He said the committee is only considering the options - but also added that most of the members of the 8 persons committee are pro-decriminalization - including two members who are regular users of marijuana.

And that's why he's invited PUP Senator Karen Bodden to lend her considerable experience and knowledge to the committee.

She meets with the group for the first time on Thursday - but spoke to us today. She said that the public, national conversation about marijuana use is one that she's been waiting to hear for a long time She's happy that it's finally started but, So far, not so happy with the direction it's going. She told us more:..

Senator Karen Bodden
"Today I am happy because I believe that we are at that point where that conversation that takes place in an honest, open manner. For me I am excited because what I have been trying to do for decades as you put it - I can finally see it happening. I can finally see parents throughout that period - have suffered from all the ills of marijuana use. In particular parents who have come to me seeking assistance for their child are now able to better understand the conversation and basically decriminalization should have been at the end of a continuum, so to speak. Had we been responding as we ought to have been responding to the data presented throughout the years - it would have been a time now when people would have had access to the right education, where students coming out of school would be armed with skills that they could make decisions, where the society would not feel that the lesser burden is just to decriminalize it and get them off your back because that seems to be how people start to feel - that we are so caught up in this marijuana issue that we have no way out and all that would not have been happening at the pace that it is happening today where in my mind its being manage in a haste that doesn't make much sense."

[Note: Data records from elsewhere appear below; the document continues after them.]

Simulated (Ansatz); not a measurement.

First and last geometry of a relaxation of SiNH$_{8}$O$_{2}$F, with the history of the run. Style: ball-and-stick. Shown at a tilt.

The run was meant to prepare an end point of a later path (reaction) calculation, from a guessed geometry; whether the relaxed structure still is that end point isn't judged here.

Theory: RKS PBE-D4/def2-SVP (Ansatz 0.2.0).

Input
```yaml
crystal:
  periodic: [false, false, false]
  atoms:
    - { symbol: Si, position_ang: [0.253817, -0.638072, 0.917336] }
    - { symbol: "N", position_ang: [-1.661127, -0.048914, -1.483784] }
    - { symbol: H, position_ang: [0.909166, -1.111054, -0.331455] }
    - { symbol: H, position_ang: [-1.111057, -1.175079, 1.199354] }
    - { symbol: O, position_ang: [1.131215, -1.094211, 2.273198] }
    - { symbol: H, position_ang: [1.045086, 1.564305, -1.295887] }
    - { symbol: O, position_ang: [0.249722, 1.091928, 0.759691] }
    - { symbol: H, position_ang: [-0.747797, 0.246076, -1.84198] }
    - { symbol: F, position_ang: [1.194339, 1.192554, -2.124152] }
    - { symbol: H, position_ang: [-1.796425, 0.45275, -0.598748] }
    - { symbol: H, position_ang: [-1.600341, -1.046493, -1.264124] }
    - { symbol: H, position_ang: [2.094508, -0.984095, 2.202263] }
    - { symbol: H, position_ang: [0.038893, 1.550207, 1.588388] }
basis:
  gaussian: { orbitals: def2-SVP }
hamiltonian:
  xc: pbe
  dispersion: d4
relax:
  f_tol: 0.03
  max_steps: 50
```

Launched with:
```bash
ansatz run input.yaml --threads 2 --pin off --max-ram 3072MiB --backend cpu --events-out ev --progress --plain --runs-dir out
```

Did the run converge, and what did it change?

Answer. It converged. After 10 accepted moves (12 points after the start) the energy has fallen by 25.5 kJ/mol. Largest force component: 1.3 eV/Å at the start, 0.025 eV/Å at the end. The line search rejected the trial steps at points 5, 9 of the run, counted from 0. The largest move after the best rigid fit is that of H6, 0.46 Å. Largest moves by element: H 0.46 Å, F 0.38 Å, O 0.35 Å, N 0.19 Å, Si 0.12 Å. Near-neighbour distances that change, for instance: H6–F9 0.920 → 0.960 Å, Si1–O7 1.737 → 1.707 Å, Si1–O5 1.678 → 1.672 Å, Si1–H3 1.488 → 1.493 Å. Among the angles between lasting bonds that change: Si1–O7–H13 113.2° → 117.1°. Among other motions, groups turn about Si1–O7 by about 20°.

"So yes, over the years we could have form the foundation and the foundation would have been prevention education. This is where I believe that if the committee is serious it cannot just focus on decriminalization, cannot, because that would be adding another injustice to the same people that they are targeting to help. It's not right. Most of the young people who will jump on the decriminalization bandwagon have very little education or very little information about what it is that they are jumping on the bandwagon for. All they see is that "the Babylon (police) can't harass me no more because this is so and so and Doug Singh is a big man because he does so and so." buts it's not fair, they are manipulating the ignorance and the lack of information and that it not right."

Jules Vasquez
"You think that smoking marijuana is a bad thing?"

Senator Karen Bodden
"Bad is an operative word and so I want to look at the dynamics actually. From my experience working in the schools and still doing so because I do drug counseling as well with families and when I see where a student at 16 years old goes on the street and he purchases marijuana, but he has never smoke "hydro" he just smoke the regular cannabis and when that child finish smoking that child gets so paranoid that he walks the floor for 3 nights without sleeping; he can't sleep and he is look for edge weapons to take care of his family because they are a threat to him in his state of mind. At 16, then I see the mother coming into my office with her son in that condition. There is no way that I can sit in front of you and say smoking marijuana is no big deal and when I have to take that child to the psych unit and then drive the child up to Belmopan where the child is then kept for 8 days in the psych unit before being release so that they can detox and I take that child home and to date that child has still not return to the form of normalcy, so he is still not in school."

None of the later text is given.